But violence has continued in the turbulent east, while in the west, up to 600 people were killed in fighting in Kinshasa in March between the army and forces loyal to defeated presidential candidate Jean-Pierre Bemba.

The UN force, known by its French acronym MONUC, first deployed in mineral-rich Congo in 1999. Since then, 98 peace-keepers have been killed.

The eight-page French-drafted resolution deplored the continued clashes, human rights violations and illegal arms trafficking in Congo and called for the disarming, demobilizing and resettlement of Congolese and foreign armed groups.

It also spells out in greater detail than before the UN role in achieving those goals and provides for the force to train Congolese armed forces and police in observation of human rights.

It sets a cap on the U.N. force of 17,030 military personnel plus some 1,900 military observers, police and police trainers.

''This resolution is important because it adapts MONUC to the new needs of the DRC, and because it is oriented towards the future,'' said French Ambassador Jean-Marc de la Sabliere in a statement.

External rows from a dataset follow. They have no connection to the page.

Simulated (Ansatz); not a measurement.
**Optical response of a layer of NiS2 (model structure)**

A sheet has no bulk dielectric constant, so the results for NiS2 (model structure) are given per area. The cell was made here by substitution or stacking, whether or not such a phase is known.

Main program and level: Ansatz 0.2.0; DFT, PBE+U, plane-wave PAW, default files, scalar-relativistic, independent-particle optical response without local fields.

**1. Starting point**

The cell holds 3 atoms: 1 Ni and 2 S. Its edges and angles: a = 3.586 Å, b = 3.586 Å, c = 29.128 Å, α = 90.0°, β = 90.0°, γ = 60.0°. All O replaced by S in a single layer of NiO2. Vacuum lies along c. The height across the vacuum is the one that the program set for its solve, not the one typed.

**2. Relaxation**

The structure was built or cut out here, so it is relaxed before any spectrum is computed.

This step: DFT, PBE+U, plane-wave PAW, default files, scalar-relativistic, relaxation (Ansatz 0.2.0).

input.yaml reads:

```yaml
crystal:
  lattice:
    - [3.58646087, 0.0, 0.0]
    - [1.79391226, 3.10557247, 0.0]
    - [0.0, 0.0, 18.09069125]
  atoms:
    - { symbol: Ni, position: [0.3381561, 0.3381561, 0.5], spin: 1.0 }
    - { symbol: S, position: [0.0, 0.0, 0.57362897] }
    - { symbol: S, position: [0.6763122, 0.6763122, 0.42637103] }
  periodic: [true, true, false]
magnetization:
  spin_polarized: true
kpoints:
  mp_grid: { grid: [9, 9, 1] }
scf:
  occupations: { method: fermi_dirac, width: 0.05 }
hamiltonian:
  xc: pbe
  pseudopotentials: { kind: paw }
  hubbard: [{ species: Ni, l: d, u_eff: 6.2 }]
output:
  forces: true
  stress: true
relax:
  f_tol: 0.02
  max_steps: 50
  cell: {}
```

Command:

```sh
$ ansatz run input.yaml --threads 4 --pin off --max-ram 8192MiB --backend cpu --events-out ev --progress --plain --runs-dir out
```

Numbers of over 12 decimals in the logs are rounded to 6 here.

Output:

The resolution requested Ban to report periodically on developments in Congo and to submit by November 15 ''a report containing benchmarks and an indicative timetable for the gradual drawdown of MONUC.'' ''We would like MONUC to remain at full strength until the end of the year,'' Congolese envoy Atoki Ileka told reporters. ''In the short term it's good to have it but in the long run it's good to have an exit strategy.'' A Security Council mission will go to Congo next month to supervise the implementation of the new mandate, de la Sabliere said.